Adding and subtracting integers to/from a RCU-protected pointer makes
sense to me.

Adding and subtracting integers to/from an RCU-protected integer makes
sense in many practical cases, but I worry about the compiler figuring
out that the RCU-protected integer cancelled with some other integer.
I am beginning to suspect that the few uses of RCU-protected array
indexes should be converted to pointer form.
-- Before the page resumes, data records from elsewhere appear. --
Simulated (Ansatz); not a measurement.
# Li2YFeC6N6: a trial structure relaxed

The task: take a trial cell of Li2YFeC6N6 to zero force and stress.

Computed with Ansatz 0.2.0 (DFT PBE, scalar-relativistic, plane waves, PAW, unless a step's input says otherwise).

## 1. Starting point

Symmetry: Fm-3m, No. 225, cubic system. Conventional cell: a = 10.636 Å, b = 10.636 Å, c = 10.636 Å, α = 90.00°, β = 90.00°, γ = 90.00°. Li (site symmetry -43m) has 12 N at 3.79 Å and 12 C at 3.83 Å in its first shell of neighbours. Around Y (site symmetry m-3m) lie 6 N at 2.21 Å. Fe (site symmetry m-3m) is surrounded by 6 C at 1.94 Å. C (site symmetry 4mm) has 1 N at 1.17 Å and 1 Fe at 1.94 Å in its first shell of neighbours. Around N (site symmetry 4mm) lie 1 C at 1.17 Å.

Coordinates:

I don't feel all that good about subtractions involving an RCU-protected
pointer and another pointer, again due to the possibility of arithmetic
optimizations cancelling everything.  But it is true that doing so is
perfectly safe in a number of situations.  For example, the following
should work, and might even be useful:

	p = atomic_load_explicit(&gp, memory_order_consume);
	q = gq + p - gp_base;
	do_something_with(q->a);  /* No ordering, but corresponding element. */

But at that point, the RCU-protected array index seems nicer.  Give or
take my nervousness about arithmetic optimizations.

> > o       Array indexing.  The value from rcu_dereference() is used both
> >         before and inside the "[]", interestingly enough.
> 
> Well, in the C sense, or in the actual "integer index" sense? Because
> technically, a[b] is nothing but *(a+b), so "inside" the "[]" is
> strictly speaking meaningless. Inside and outside are just syntactic
> sugar.

Yep, understood that a[b] is identical to b[a] in classic C.  Just getting
nervous about RCU-protected integer indexes interacting with compiler
optimizations.  Perhaps needlessly so, but...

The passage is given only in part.